Instead of something from Little Women, the homeschool scene at my house would play out more like a scene from Raising Arizona ("She's got more than she can handle") or that scene from Secrets of the Ya Ya Sisterhood where all of her kids are throwing up at once. In other words, I think homeschooling at my house would be slightly chaotic and not so productive.

Emma has learned to read pretty much on her own, though. And the kids love to sit and draw and make stuff all day long. They're great at having tea parties. Maybe my homeschool could be sort of a charter school that specializes in reading, making paper airplanes and having tea parties? We would blow everyone's socks off!

After visiting Emma's new elementary school many times in the last several weeks, I am more than convinced that those people have their act way more together than I do in the school department. I am not even going to try to compete. She will be in a Spanish immersion classroom where half of her day will be in Spanish. My semester in Sevilla in college was awesome, but I'm not sure it qualifies me to teach kindergarten in Spanish. I can order a "ron y coke" like nobody's business, though.
At Emma's school there are also lots of opportunities for art and drama, a great library, a cafeteria, a big gymnasium, music room, orchestra, and two playgrounds. Not to mention hundreds of new potential friends. Again, I can't compete.
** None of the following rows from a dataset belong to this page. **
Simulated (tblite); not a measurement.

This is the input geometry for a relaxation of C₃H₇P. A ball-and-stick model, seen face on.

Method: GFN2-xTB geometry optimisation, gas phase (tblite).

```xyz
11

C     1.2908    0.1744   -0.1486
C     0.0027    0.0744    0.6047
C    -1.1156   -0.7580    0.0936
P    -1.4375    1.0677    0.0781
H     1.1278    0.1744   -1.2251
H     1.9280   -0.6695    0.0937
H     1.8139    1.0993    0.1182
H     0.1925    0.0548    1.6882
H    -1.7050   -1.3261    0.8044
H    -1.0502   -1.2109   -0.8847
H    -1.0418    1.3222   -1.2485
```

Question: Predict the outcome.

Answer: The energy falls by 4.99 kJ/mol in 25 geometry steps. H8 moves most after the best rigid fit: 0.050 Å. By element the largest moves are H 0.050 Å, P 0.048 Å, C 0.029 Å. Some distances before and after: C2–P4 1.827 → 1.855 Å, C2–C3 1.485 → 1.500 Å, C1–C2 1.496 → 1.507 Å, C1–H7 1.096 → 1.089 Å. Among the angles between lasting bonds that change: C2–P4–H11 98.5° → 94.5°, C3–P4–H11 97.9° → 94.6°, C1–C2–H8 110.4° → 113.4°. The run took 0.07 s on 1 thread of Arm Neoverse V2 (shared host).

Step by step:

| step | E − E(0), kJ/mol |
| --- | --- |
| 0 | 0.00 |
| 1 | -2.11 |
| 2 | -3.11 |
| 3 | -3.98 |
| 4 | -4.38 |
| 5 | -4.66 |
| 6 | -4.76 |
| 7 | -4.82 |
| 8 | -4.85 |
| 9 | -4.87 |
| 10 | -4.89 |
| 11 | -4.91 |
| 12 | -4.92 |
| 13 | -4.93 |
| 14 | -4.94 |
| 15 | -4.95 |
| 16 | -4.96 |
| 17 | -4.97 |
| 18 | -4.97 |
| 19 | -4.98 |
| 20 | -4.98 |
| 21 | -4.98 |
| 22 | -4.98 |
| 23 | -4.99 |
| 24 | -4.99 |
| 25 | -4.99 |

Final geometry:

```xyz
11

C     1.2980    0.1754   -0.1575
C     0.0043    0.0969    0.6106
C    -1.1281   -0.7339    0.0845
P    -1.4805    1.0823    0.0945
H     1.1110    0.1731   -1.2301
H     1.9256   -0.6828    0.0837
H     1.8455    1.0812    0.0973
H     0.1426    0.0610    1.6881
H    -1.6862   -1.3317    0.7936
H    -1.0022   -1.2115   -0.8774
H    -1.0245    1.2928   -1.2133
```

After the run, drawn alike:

I realize that everyone is different and there is no one-size-fits-all approach to educating our children. I do question some people's interpretation of teaching at home though. I used to tutor a little girl who was "homeschooled." Basically she did a computer program by herself while her parents went to work. The program was designed for a second grader...and she was in middle school. I've also talked to another mom who bragged that homeschooling wasn't that hard because she just had her children watch videos to learn what they needed to know. I know there are tons of parents out there who are doing a great job with homeschooling and their kids are probably as smart as they come, but I think there's a good chance that with homeschooling becoming so trendy, some parents could wind up doing it because they want to be like the other parents they know who are doing it or because they believe it is the "right" thing to do, and that doesn't necessarily qualify them to be their child's only source of knowledge.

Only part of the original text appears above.